Clay Wagstaff embeds his curious and compelling landscapes with self-conscious traces of his process. Exposed grids—lines sketched on the canvas that bleed through the oil paint—materialize in skies over seas, trees and shorelines. Evidence of an order underneath, this overt gesture on one hand telegraphs a desire to control and on the other acknowledges an almostness to Wagstaff’s efforts to replicate nature. “A Natural Order” was this Utah-based artist’s second exhibition at Sears Peyton. Like “Dynamic Symmetry,” his last (2007), its title refers to theories of Leonardo da Vinci concerning laws of natural design.
Wagstaff often contrasts paired things in his paintings (here 2008 or ’09), a duality apparent in his execution as well. His brushstrokes are rough and broad, uneven, in the skies, streaked in muted colors precisely selected to portray hazy days. At the same time, his focus on minutiae is fierce, as in Ocean No. 23, at 36 by 80 inches among the largest works on view, in which detailed ridges on the faces of two giant boulders make them look like embroidered tapestry. An almost paint-by-numbers quality isolates each pool of shade on the rocks and the dark spots in the light gray-green waves and foam breaking on the sand.
Some of the tension in this work stems from the contrast Wagstaff establishes between the paired elements, where one is idealized, nearly perfect, and the other appears flawed and, perhaps, more realistic. Two treetops, alone, are rendered in vivid relief, as in a Japanese print, against a mustard yellow background in Tree Silhouette No. 3; one tree is whole and healthy while the other appears skeletal.In Birds with Crescent Moon, what look like vultures rest on the uppermost branches of another pair of evergreens. Here, one treetop is symmetrical, crowned by an opened-wing vulture, while the other is roughly shaped, with four stooped avians seemingly too big for their perches, a delicate menace.

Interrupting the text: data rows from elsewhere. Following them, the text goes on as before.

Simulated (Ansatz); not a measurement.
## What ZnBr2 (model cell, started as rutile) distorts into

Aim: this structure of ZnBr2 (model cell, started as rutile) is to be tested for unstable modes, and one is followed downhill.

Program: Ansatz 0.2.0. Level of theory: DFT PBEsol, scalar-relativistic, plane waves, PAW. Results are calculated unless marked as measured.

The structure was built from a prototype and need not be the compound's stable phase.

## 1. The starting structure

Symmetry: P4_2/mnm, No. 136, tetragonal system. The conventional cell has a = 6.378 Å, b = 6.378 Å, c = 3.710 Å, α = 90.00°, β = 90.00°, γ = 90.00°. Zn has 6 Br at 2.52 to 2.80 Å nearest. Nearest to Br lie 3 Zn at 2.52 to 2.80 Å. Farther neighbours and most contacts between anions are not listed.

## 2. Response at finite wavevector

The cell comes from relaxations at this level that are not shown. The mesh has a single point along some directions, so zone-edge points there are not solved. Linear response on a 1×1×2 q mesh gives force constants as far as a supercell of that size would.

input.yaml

Still, there’s something soothing in Wagstaff’s straightforward, undramatic settings, a sense that the world, as this artist depicts it, is quiet, calm and manageable—an effect that is heightened when we step away from the paintings. At a remove, the vultures are just birds, and you don’t notice the grids keeping chaos at bay. Like a stoic cousin to the Hudson River School painters, Wagstaff, with his ideas of order, draws something spiritual out of the hush he creates in his unpeopled, unsentimental landscapes.